Tax credit is equal to 6% of the relevant eligible costs incurred, with a maximum annual amount of 1,5M€.To determine the tax credit, taxpayers shall consider the same eligible expenses as for R&D credit, under the same conditions, except for those relating to industrial property rights indicated in letter d) above. However, to obtain the increase of 150% for expenses related to under 35 personnel, it is sufficient that the employees obtained a degree in design or other equivalent qualifications, instead of the PhD required for the other two tax credits treated before.
Tax credit on training expenses for Industry 4.0 plan
The Budget Law amended also the regulation of the tax credit for training 4.0, introduced by the law n. 205/2017, paragraphs 46-56. More in detail, from the tax period following the one in course on 31 December 2019, the tax credit for training 4.0 is available to:
- small enterprises, for an amount equal to 50% of eligible expenses, up to a maximum of 300K€;
- medium-sized enterprises and large enterprises, for an amount respectively equal to 40% and 30% of eligible expenses, up to a maximum of 250K€.

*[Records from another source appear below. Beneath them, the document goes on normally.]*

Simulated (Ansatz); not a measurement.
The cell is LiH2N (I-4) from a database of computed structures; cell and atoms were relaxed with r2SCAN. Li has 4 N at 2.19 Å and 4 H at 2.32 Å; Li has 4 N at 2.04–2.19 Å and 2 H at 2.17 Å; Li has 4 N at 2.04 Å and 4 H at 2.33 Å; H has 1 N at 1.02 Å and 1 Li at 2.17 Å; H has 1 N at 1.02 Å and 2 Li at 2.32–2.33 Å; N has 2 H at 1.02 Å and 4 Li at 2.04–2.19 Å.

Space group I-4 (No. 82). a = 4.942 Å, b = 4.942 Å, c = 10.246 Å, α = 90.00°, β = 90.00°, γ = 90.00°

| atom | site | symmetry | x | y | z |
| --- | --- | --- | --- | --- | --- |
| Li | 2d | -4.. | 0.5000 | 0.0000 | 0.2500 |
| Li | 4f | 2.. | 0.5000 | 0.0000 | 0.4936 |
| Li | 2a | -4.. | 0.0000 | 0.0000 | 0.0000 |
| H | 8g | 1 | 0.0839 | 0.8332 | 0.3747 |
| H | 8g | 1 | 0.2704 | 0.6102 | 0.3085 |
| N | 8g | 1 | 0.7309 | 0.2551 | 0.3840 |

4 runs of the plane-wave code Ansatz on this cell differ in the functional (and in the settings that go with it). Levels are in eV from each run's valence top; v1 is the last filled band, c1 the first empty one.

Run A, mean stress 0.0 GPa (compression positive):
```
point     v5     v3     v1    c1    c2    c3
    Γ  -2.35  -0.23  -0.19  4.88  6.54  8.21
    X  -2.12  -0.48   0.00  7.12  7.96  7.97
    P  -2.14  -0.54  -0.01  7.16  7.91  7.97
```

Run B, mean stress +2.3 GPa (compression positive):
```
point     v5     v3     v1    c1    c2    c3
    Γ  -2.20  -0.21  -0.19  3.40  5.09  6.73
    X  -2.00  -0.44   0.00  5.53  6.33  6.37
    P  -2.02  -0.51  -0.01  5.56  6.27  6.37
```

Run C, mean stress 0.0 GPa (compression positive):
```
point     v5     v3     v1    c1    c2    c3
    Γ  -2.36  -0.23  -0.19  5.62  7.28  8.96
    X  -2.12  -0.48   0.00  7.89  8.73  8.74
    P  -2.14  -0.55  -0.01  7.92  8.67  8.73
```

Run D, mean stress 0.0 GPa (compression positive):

Provided the maximum annual amount available for each type of enterprise, the tax credit is equal to 60% of the costs incurred whereas the training activities are addressed to disadvantaged or very disadvantaged workers as defined by the decree of the Ministry of Labour and Social Policies issued on 17th October 2017. With the Budget Law 2020 it is no longer necessary for benefiting from the tax credit the stipulation and the deposit with the territorial inspectorate of labour of the collective employment agreements. At the same time, the law introduces, among the eligible training activities defined by the implementing decree issued on 4th May 2018, also those provided by high technical institutes.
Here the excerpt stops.